The witch, however, wins the prize by way of stabbing guests with a spider that is either attached to her sticky, froglike tongue or actually part of her tongue. Sure, the Skeleton gets a rather adorable little snake, but only the witch has both a tongue and a venomous critter, and as you know I'm wont to do, I can only interpret what I see here very literally; that this is a witch who consists entirely of a face with a hat and a spider tongue and who also lives as a doorbell for some reason. Why the hell not? Witches be crazy, that's the popular saying with the kids right? And they say this as a form of praise because they admire the free spirit and wild imagination of witches, and want to hang out with them at their killer parties...???





The first photograph I ever took in a Fred Meyer wasn't even when we hit Oregon, however, but in an isolated little desert town where we stayed the night on our road trip and I may or may not have gotten what may or may not be bed bug bites. I just needed batteries, but I knew this "Fred Meyer" place might also have some interesting new haunters running around. It was smaller, and its seasonal aisle paled in comparison to those I'd see in Portland locations, but these lovely ghosts have been present at all of them.

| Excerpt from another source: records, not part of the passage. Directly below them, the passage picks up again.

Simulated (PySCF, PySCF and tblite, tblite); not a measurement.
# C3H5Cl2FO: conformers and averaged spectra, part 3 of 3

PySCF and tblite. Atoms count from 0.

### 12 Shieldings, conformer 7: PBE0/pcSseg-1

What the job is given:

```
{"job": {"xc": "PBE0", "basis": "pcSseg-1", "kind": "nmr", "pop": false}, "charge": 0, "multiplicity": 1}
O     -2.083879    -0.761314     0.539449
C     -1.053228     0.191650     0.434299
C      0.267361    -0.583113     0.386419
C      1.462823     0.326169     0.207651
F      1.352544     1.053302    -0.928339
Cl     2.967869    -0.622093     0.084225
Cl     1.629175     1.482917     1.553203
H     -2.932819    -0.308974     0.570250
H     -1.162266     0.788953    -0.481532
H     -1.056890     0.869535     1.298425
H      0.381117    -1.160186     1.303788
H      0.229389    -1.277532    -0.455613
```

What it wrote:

I love that intentionally weathered, slightly rotten look, which is supposed to make the decoration itself look like an old, hand-carved wooden sculpture, but since it's not made of any such material anyway, I can only end up reading the ghosts themselves, conceptually speaking, as being made of wood. Just a wooden ghost dad and his woooden ghost kids having a night on the town, singing Halloween carols, flashing their giant "SPOOKY" at unsuspecting locals. How do you even have to die to become a ghost made of wood? I'm, uh, asking for a... friend.





Check out these "push lights!" You can mount them on your wall and just bump them on and off. They come in pumpkin, of course, but more interesting is the eyeball and Totally Not Jack Skellington. That's the second Jack Skellington knockoff we've seen this year. I actually really look forward to a day when he becomes as ripped off as Rudolph, who also began as a copyrighted character.





Metallic Jack-O-Lantern mummies?! Wait a minute...why is this almost one of the ONLY times I've seen figurines of pumpkins that are mummies!? Come to think of it, I've seldom seen figurines of pumpkins crossed over with any other monsters. Where the hell are all the other mumkins? And vampkins? And frampkinsteins? And skelekins? And...what would ghost ones be called? Bookins? No, that just reads like "book," and that's far too silly. Obviously they would be BOOPKINS.





Speaking of other monsters, you can also pick up a bunch of them with no arms or legs on fancy little stands, of which the mummy, as usual, has the spookiest and cutest appearance.





Here's another weirdo witchy item, consisting of a light-up, talking crystal ball and a pair of green hands. The hands are the interesting part, because coupled with the fact that this item also speaks in a witchy voice, I once again can't help the impression that I'm actually seeing a complete, actual witch here. Why else would there be hands present, but nothing else? This witch is nothing but her own hands and her crystal ball.

My appreciaton for witches has SKYROCKETED since last year.





Slapping clown stuff onto a skeleton doesn't usually look quite as good as either an actual clown or a regular skeleton, but the monochrome of this specimen is pretty tasteful and looks particularly good on a bones.





I know this isn't the kind of quip I usually make, but for once, but this is one baked-ass witch. Baked or drunk or high as a kite on something. Actually, being a witch, that's entirely appropriate and the answer is likely a combination of toad secretions and fungi. "hEyy kIdss yOuuu gOtTa tr-trY tHis...you GOTta..you...this ERGOT *weak air guitar*"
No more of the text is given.